Content scope: The print collection does well here. I can see no egregious gaps in topic. It could perhaps do with more art themed resources (for an arts-based school), and more Indigenous materials. The digital collection is more spotty. It has encyclopedic resources, but largely sticks to general knowledge in science and history, without anything in depth, and with nothing on language arts or art.
Accuracy, authority, and bias: High marks here. All of these resources, physical and digital, are produced by established publishers with no obvious, unconventional biases.
Arrangement and presentation: I would argue that both types of reference are underused at the moment, in part because of how they are presented to users (teachers and students). More on this later.
Relation to similar works: There does seem to be some significant overlap in the digital collection, with a lot of very similar encyclopedia resources. I assume this is the result of sets of resources having been purchased together, so may be unavoidable.
Timeliness and permanence: The physical reference section is largely out of date. Riedling and Houston (page 18) suggest expiry dates on the order of five years for all but the history resources (which get 15), and Mardis (page 150) suggests similar dates. This section of the library has been gradually shrinking as books get weeded out, but there has been little new investment in it. The digital collection is of course up to date and updated regularly.

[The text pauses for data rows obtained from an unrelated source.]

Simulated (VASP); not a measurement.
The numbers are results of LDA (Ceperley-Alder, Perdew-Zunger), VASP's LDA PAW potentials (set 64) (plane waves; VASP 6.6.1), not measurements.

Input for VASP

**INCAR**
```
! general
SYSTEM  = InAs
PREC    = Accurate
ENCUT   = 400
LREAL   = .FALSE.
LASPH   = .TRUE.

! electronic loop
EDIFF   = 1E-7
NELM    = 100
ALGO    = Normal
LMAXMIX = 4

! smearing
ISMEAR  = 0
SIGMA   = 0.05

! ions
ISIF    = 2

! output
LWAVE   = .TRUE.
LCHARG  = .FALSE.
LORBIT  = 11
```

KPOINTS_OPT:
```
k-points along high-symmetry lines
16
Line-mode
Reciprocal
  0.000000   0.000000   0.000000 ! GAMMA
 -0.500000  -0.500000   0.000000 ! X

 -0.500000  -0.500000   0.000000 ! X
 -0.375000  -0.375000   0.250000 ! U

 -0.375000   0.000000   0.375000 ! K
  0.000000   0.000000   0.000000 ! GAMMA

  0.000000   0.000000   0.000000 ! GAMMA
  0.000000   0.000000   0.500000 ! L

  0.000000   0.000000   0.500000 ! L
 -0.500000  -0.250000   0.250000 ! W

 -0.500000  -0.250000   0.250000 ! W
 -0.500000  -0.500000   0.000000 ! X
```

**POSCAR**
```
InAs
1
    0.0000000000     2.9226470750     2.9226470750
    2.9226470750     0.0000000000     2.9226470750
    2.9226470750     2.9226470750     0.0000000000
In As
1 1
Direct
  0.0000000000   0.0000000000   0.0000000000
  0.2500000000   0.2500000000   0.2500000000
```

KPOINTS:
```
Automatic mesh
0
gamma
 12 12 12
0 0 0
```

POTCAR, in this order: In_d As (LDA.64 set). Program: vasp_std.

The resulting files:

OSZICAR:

Accessibility/diversity: Having the digital collection accessible outside of school certainly helps here. The French language resources might not be a huge benefit to our school, but given that these resources are district-wide, they are vital to French immersion students.
Cost: Many of the limitations on the current state of the collection come down, I’m sure, on cost issues.
What Needs to Change
Budgetary limitations and the limits of what digital resources actually exist are probably always going to keep us from achieving even the “acceptable” standard of 7000 nonfiction or reference resources from Achieving Information Literacy for a school of our size (Page 28). But nevertheless, the physical reference section needs to continue to be weeded, and new resources need to be acquired to replace old ones so it doesn’t shrink forever. I’m told by the teacher librarian that the physical reference section doesn’t get a huge amount of use, so while there wouldn’t be circulation data either way on books that don’t leave the library, this indicates to me that usage patterns aren’t enough of a defence to keep the least up to date books from being removed and replaced. What most needs to go depends on checking the publication dates for each resource (which I can’t do at the moment since it’s spring break), and what needs to be acquired is likewise dependent on what goes. One thing that I think should rise to the top of the list, though, is encyclopedias. We don’t need as many encyclopedias as we’ve got when we also have so many digital encyclopedias. And for resources to acquire, I mentioned art resources (an encyclopedia of famous artists, for example, or something similar) and resources on Indigenous people. I think it might also be worth considering some bilingual dictionaries, French because intermediate students take French, and perhaps some other languages that fit with languages that have strong representation in our school like Korean, Punjabi, or Spanish. This would support diversity and accessibility, and there is no digital equivalent in the online collection.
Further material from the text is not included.